Next, you should be prompted to change your password. The link below has password rules:
http://www.oscer.ou.edu/password_change.php
NOTICE the underscore in the URL, between password and change.
On that webpage, FOLLOW ONLY STEPS 3 AND 4.
Next, you’ll get a Unix prompt – possibly but not necessarily a percent sign – with the cursor after it, like so:
%
There may be some information before the prompt character, such as the name of the computer that you’ve logged in to (which may be different from sooner.oscer.ou.edu), your user name, and so on. For purposes of these materials, we’ll generally use the percent sign % to indicate the Unix prompt.
Check the lines of text immediately above the Unix prompt. If there are lines of text that read something like:
No directory /home/yourusername! Logging in with home = "/".
then you should log out immediately by entering
% exit
and then log back in. If you repeatedly have this problem, then please send e-mail to:
support@oscer.ou.edu
Check to be sure that you’re in your home directory (a directory in Unix is like a folder in Windows, and your home directory in Unix is like your desktop in Windows):
% pwd
/home/yourusername
This command is short for “Print working directory;” that is, “print the full name of the directory that I’m currently in.” The output is the name of the directory that you’re currently in.
If your current working directory is just a slash (which means the root directory, which is like C:\ in Windows), rather than something like /home/yourusername, then you should log out immediately (as above), then log back in.
If you repeatedly have this problem, then please send e-mail to:
support@oscer.ou.edu
II. SET UP (FIRST TIME LOGGING IN ONLY)
You should have been prompted to change your password when you first logged in.
If If you WEREN’T already prompted to change your password, then please IMMEDIATELY do the following:
From the PC of your choice (Windows, MacOS, Linux or whatever), bring up your web browser (Internet Explorer, Firefox, Opera, Safari, Chrome or whatever) and go to:
http://www.oscer.ou.edu/password_change.php
(NOTICE the underscore in the URL, between password and change.)
Follow the instructions on that page to change your OSCER password. (DO ALL STEPS.)
Please note that this password change will affect only your accounts on OSCER computers, not anywhere else (including not affecting any other OU IT accounts if you’re at OU).
You WON’T have to do this for future logins.
You should have been prompted to set your e-mail address when you first logged in.
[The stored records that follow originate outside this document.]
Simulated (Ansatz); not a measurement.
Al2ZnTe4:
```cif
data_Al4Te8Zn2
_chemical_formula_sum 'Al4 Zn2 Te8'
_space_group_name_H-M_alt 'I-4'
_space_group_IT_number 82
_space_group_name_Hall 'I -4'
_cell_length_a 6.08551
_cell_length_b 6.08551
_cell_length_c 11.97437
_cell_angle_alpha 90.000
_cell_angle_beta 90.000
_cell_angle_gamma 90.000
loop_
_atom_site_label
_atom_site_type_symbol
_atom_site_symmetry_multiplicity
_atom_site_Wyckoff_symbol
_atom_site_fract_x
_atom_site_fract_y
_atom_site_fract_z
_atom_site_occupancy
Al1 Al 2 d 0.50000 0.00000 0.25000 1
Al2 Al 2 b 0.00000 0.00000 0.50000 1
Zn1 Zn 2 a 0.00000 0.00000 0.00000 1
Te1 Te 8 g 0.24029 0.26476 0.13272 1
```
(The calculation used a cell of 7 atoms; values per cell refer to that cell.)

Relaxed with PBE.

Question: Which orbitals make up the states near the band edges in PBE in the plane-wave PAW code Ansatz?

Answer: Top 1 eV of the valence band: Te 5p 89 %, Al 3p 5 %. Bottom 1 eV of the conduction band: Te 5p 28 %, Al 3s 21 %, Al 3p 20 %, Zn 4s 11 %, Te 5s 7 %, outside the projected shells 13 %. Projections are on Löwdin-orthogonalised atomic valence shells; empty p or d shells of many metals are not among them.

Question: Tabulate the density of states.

If you WEREN’T already prompted to change your e-mail address, then please IMMEDIATELY enter:
% change_email youremailaddress@yourinstitution.edu
but replacing youremailaddress@yourinstitution.edu with your e-mail address.
You WON’T have to do this for future logins.
At the Unix prompt, enter exactly the bold text below, excluding the percent sign, which indicates the Unix prompt:
% echo youremailaddress@yourinstitution.edu > ~/.forward
You WON’T have to do this for future logins.
NOTES
You should replace youremailaddress@yourinstitution.edu with your e-mail address.
After your e-mail address comes a blank space, then a greater-than symbol, then a blank space, then tilde slash period forward, with no spaces between them.
At the Unix prompt, enter exactly the bold text below, excluding the percent sign, which indicates the Unix prompt:
% cp ~hneeman/.vimrc ~
This command means: “Copy the file named .vimrc that’s in Henry Neeman’s home directory into my home directory.”
You WON’T have to do this for future logins.
NOTICE:
The Unix copy command is cp.
The first filename after cp is the source (the thing that you’re making a copy of); the second is the destination (the name and/or location of the copy).
Henry Neeman’s username on OSCER supercomputers is hneeman.
The filename .vimrc begins with a period (very important). The filename is pronounced “dot vim-are-see.”
In Unix, filename s are case sensitive, meaning that it matters whether you use upper case (capital) or lower case (small) for each letter in a filename.
In Unix, pieces of a filename (or actually of the directory that it’s in) are separated by slashes, NOT by backslashes as in Windows.
The symbol ˜ (known as a tilde, pronounced “TILL-duh”) denotes your home directory (another way to denote your home directory is ˜yourusername).
The substring ˜hneeman means “the home directory of the user named hneeman.”
There are no spaces between the slash and the .vimrc.
If for some reason this doesn’t work, try:
% cp /home/hneeman/.vimrc /home/yourusername
Enter the following command:
% cp ~hneeman/.nanorc ~
You WON’T have to do this for future logins.
Create a subdirectory of your home directory named NCSIPARI2011_exercises, like so:
% mkdir ~/NCSIPARI2011_exercises
NOTICE: In the subdirectory name NCSIPARI2011_exercises, the NCSIPARI MUST BE CAPITALIZED; that is, the directory name is “capital-N capital-C capital-S capital-I capital-P capital-A capital-R capital-I underscore exercises” with no spaces or other characters in between.
This command means: “Create a directory named NCSIPARI2011_exercises as a subdirectory inside my home directory” (it’s like creating a new folder named NCSIPARI2011_exercises on your desktop in Windows).
You WON’T have to do this for future logins.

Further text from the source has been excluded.